So it was not without a few jangly nerves that I picked up the whisk, flour and eggs; which by the way we bought at the Santa Fe farmers market, free range, and ungraded from a local farmer and his Aracauna hens and they were BLUE AND GREEN! And I made three first attempts.
First was a recipe I found on the Web for High Altitude Blueberry Cream Scones. I was very nervous about adjusting my own recipes and thought I'd play it safe by using one someone else had fiddled with. I should have known better. They were OK, but the texture was more muffin-like than scone-like, a bit airy and not to my taste.
My second attempt was at Joe Froggers. For anyone who isn't from New England, and Marblehead, Massachusetts more specifically, Black Joe's Joe Froggers are enormous molasses spice cookies with a good dose of rum and a generous spoonful of salt. They're wonderful and I used to love to have them for dessert at the Bear Mountain Inn in New York back when my kids were small and we lived in Bear Mountain State Park. I don't know what made me think of them after all these years, but I suddenly got a yen for that spicy, mollassasy flavor and I wanted to try them at altitude.
They came out wonderfully - I adjusted a recipe I got from the Cooks Country website and whipped up a batch. I still have some dough and will bake more and take photos hopefully tomorrow so I can post the recipe for you all (I used a different recipe than the one in the article). That brings me to yesterday's attempt: The Plum Almond Upside Down Cornmeal Cake.
This recipe is a riff on one I found on the Food Network for Skillet Pineapple Upside-down Cake. I had bought some beautiful plums at the Farmer's Market and wanted to use them for a frangiapane tart - but you know how that goes; I've had cornmeal on the brain since I got here and so the plums picked up on my little mind game and decided they wanted to be on cornmeal. Besides, I'd always wanted to bake a cake in an iron skillet and had just become the proud owner of a two pan Lodge Set courtesy of Costco Albuquerque. How could I say no? So here's what I did. I took the original recipe:
Pineapple Upside-Down Cornmeal Cake
Recipe courtesy Alton Brown, 2004
Show: Good Eats
Episode: True Grits
Altitude: Sea Level
Ingredients
3/4 cup whole milk
1 cup coarse ground cornmeal
4 ounces unsalted butter
8 ounces dark brown sugar, approximately 1 cup
6 slices canned pineapple in heavy syrup
6 maraschino cherries
1/3 cup chopped pecans, toasted
3 tablespoons juice from canned pineapple
3 whole eggs
4 3/4 ounces all-purpose flour, approximately 1 cup
2 teaspoons baking powder
1/2 teaspoon salt
5 3/4 ounces sugar, approximately 3/4 cup
1/2 cup canola oil
Preheat oven to 350 degrees F.
In a microwave-proof dish, bring the milk to a boil. Remove the milk from the microwave and add the cornmeal. Stir and let soak at room temperature for 30 minutes. Set aside.

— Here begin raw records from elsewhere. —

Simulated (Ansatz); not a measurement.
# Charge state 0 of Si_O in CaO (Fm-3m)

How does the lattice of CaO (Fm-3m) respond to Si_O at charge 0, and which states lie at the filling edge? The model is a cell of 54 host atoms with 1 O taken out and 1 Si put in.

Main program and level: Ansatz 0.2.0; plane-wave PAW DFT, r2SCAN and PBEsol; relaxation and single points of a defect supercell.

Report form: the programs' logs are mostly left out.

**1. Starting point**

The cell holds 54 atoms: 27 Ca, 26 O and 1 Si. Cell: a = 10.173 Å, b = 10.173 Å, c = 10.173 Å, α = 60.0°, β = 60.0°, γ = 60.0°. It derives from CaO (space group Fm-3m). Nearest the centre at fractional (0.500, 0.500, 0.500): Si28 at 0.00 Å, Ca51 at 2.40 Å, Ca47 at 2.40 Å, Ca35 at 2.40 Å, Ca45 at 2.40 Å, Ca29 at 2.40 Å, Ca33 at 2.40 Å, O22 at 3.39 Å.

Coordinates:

Melt the butter in a 10-inch cast iron skillet over medium heat. Once the butter has melted, add the brown sugar and stir until the sugar dissolves, about 5 minutes.
Remove the skillet from the heat and carefully place 1 slice of pineapple in the center of the pan. Place the other 5 slices around the center slice in a circle. Place the cherries in the centers of the pineapple slices and sprinkle the nuts evenly over the fruit. Drizzle pineapple juice over top.
Sift the flour, baking powder, and salt into a medium mixing bowl and whisk to combine.
In a separate mixing bowl, whisk the eggs. Add the sugar to the eggs and whisk to combine. Add the canola oil and whisk. Add the cornmeal and milk mixture to the egg mixture and whisk to combine. Add this to the flour and stir just until combined. Pour the batter over the fruit in the skillet and bake for 40 to 45 minutes. Remove from oven and let cool for 30 minutes in the skillet. Set a platter on top of the skillet and carefully invert the cake. Serve.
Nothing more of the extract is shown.